The indicators proposed herein aim to capture and illustrate the environmental and sustainability benefits of projects relating to green buildings, which are recognised by the GBP (2018) for Green Projects under one of the ten broad categories of eligibility for Green Projects:

"green buildings which meet regional, national or internationally recognised standards or certifications".

The GBP category for Green Buildings is understood to address broad considerations such as water usage and waste management in addition to energy consumption, whereas a focus solely on energy-efficiency and low carbon in buildings would come under the GBP category "energy efficiency (such as in new and refurbished buildings...)", and it is therefore recommended that these projects be reported using the relevant indicators and templates provided by the aforementioned "Harmonized Framework for Impact Reporting".

This document builds on the previous work published by the GBP Impact Reporting Working Group in June 2017 entitled "Suggested Impact Reporting Metrics for Sustainable Water and Wastewater Projects", in February 2018 of "Suggested Impact Reporting Metrics for Sustainable Waste Management and Resource-Efficiency Projects", and in June 2018 of "Suggested Impact Reporting Metrics for Clean Transportation Projects".

While this document proposes certain quantitative impact reporting metrics, the GBP also encourages issuers to provide qualitative information in relation to their green building projects, whether they be for new buildings or the retrofitting of existing buildings. Such qualitative information is also encouraged to provide for a meaningful contextualisation of the baseline situation and the improvement as a result of the project. For green building projects, as is highlighted in the aforementioned wording of this GBP category, regional, national or (optimally) internationally recognised standards or certifications are key, providing important baselines against which the green building project can be benchmarked. Other salient information such as the siting of the building and its purpose may be critical to understanding the design of the project, and its benefits in managing resources and protecting the environment. Indeed, while, as aforementioned, this document does not cover impact reporting on projects focussed specifically on resilience to climate change, which may be deemed to fall under the GBP category of "climate change adaptation" for which specific metrics are yet to be proposed, the reporting of pertinent information on building resiliency to address such risks as flood prevention, heat stress and water shortages is nevertheless strongly encouraged.

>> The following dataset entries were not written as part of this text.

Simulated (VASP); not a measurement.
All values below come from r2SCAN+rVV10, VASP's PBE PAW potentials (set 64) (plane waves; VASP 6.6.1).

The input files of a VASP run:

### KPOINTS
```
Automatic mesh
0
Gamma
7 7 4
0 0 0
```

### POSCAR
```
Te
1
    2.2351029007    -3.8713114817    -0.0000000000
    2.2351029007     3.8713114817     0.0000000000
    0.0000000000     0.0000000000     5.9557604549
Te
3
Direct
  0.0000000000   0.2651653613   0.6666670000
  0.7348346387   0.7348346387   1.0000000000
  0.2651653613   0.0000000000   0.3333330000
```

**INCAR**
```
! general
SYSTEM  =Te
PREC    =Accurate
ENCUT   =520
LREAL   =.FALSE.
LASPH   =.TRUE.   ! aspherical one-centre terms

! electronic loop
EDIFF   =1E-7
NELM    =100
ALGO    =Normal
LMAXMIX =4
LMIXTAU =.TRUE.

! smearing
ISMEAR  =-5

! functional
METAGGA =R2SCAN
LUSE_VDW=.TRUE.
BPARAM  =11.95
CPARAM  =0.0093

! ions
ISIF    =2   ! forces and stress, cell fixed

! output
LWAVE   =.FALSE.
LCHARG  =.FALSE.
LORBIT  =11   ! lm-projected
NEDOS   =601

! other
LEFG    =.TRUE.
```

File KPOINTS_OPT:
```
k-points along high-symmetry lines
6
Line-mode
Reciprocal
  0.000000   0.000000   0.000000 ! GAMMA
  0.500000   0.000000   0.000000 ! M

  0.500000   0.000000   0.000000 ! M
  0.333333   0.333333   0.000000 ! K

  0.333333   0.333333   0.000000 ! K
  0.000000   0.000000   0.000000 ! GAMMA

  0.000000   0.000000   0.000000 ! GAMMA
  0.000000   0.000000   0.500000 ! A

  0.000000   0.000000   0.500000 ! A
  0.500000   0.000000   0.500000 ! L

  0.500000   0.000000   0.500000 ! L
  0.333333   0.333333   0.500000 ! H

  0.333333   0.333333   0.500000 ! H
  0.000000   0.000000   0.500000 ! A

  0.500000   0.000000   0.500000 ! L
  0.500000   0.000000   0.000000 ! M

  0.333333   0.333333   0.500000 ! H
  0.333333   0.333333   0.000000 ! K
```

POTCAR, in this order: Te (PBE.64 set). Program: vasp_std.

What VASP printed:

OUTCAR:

While the GBP category, as noted above, uses the term "green buildings", the Green Bond market aims to finance projects that make a significant contribution to environmental sustainability. This therefore may be deemed to encompass all ambitious "sustainable" building projects that represent meaningful progress towards this goal across all core dimensions. Although the highest potential to reduce energy consumption will result from improvements made to the existing building stock, we recognise that the needs of society and the economy will continue to drive demand for new buildings. While the construction phase will have a significant impact on the environment, including the climate, and few if any new buildings are, in reality, "zero energy buildings", we nonetheless understand the GBP's Green Building category to encompass any new building that minimises the impact of both its construction and lifecycle use on the environment in line with ambitious regulatory requirements and best industry practice.